Run (scaled) k-means on a dataset. — fit

Observations are scale()-ed before clustering.

Usage

fit_kmeans(data, k, vars, args_kmeans = list())

Arguments

data: a dataframe
k: number of clusters to create
vars: variable selection for clustering. Select multiple variables with c(), e.g., c(x, y). The selection supports tidyselect semantics tidyselect::select_helpers, e.g., c(x, starts_with("mean_").
args_kmeans: additional arguments passed to stats::kmeans().

Value

the original data but augmented with additional columns for clustering details. including .kmeans_cluster (cluster number of each observation, as a factor) and .kmeans_k (selected number of clusters).

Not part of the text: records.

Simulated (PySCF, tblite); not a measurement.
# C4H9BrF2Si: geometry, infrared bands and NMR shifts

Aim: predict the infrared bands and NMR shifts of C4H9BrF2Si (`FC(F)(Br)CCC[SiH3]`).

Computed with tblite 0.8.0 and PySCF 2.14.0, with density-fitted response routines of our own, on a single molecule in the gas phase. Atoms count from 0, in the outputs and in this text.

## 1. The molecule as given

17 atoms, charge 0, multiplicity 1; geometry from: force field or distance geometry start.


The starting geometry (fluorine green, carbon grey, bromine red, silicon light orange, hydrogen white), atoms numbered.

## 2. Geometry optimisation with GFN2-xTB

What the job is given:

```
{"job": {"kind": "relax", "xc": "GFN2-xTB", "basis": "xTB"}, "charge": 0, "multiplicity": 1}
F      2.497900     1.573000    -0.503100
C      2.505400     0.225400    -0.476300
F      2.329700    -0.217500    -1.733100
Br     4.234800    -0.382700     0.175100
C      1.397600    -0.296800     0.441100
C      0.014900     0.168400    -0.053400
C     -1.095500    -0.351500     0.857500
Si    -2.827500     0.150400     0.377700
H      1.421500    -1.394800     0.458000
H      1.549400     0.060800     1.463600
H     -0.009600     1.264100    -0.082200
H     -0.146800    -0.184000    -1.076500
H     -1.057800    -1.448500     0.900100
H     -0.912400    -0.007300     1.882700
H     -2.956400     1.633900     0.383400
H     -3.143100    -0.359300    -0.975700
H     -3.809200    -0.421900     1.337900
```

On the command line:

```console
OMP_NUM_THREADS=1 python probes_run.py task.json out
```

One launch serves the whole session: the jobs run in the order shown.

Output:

Cluster-level information is also included. For example, suppose that we cluster using the variable x. Then the output will have a column .kmeans_x giving the cluster mean for x and .kmeans_rank_x giving the cluster labels reordered using the cluster means for x. The column .kmeans_sort contains the cluster sorted using the first principal component of the scaled variables. All columns of cluster indices are a factor() so that they can be plotted as discrete variables.

Details

Note that each variable is scaled() before clustering and then cluster means are unscaled to match the original data scale.

This function provides the original kmeans labels as .kmeans_cluster but other alternative labeling based on different sortings of the data. These are provided in order to deal with label-swapping in Bayesian models. See bootstrapping example below.

Examples

data_kmeans <- fit_kmeans(mtcars, 3, c(mpg, wt, hp))

library(ggplot2)
ggplot(data_kmeans) +
  aes(x = wt, y = mpg) +
  geom_point(aes(color = .kmeans_cluster))


ggplot(data_kmeans) +
  aes(x = wt, y = mpg) +
  geom_point(aes(color = .kmeans_rank_wt))


# Example of label swapping
set.seed(123)
data_boots <- lapply(
  1:10,
  function(x) {
    rows <- sample(seq_len(nrow(mtcars)), replace = TRUE)
    data <- mtcars[rows, ]
    data$.bootstrap <- x
    data
  }
) |>
  lapply(fit_kmeans, k = 3, c(mpg, wt, hp)) |>
  dplyr::bind_rows() |>
  dplyr::select(.bootstrap, dplyr::starts_with(".kmeans_")) |>
  dplyr::distinct()

# Clusters start off in random locations and move to center, so the labels
# differ between model runs and across bootstraps.
ggplot(data_boots) +
  aes(x = .kmeans_wt, y = .kmeans_mpg) +
  geom_point(aes(color = .kmeans_cluster)) +
  labs(title = "k-means centers on 10 bootstraps")


# Labels sorted using first principal component
# so the labels are more consistent.
ggplot(data_boots) +
  aes(x = .kmeans_wt, y = .kmeans_mpg) +
  geom_point(aes(color = .kmeans_sort)) +
  labs(title = "k-means centers on 10 bootstraps")